String separation in required format, Pythonic way

I have a string in the format:

t='@abc @def Hello this part is text'

I want to get this:

l=["abc", "def"] 
s='Hello this part is text'

I did this:

a=t[t.find(' ',t.rfind('@')):].strip()
s=t[:t.find(' ',t.rfind('@'))].strip()
b=a.split('@')
l=[i.strip() for i in b][1:]

It works for the most part, but it fails when the text part has the '@'. Eg, when:

t='@abc @def My email is red@hjk.com'

it fails. The @names are there in the beginning and there can be text after @names, which may possibly contain @.
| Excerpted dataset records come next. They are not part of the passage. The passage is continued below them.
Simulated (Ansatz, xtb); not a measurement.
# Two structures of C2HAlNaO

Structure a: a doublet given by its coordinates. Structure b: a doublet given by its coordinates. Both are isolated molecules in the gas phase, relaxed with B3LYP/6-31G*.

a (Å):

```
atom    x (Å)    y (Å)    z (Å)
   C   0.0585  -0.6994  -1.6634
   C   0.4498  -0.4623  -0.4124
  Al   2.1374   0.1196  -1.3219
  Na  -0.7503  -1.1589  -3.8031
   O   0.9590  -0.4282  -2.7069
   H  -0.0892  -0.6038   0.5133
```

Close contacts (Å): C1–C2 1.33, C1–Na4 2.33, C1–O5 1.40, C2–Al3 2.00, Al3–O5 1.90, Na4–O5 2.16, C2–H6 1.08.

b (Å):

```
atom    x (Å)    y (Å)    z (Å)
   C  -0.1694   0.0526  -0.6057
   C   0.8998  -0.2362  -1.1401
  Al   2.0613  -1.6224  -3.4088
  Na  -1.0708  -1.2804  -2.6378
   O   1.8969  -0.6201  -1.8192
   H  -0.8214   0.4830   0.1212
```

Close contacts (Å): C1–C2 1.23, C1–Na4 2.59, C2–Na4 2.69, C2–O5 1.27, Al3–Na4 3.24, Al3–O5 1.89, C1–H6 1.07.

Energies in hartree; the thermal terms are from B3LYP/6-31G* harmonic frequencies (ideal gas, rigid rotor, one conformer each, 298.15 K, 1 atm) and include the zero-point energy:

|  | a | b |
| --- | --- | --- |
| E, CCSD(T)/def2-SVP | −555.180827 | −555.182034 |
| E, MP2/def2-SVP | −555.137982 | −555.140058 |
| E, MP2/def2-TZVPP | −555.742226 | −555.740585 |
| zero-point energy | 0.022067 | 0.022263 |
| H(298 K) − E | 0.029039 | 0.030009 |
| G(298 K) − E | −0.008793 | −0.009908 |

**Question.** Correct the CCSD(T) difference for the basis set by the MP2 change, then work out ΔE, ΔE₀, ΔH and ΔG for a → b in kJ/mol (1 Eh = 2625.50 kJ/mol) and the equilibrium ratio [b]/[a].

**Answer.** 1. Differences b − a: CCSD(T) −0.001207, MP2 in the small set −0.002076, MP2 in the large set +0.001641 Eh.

Clearly I can append initally with a space and find out first word without '@'. But that doesn't seem an elegant solution.

What is a pythonic way of solving this?

标签： regex string format python

7条回答

狗以群分

2楼-- · 2019-03-29 05:54

[edit: this is implementing what was suggested by Osama above]

This will create L based on the @ variables from the beginning of the string, and then once a non @ var is found, just grab the rest of the string.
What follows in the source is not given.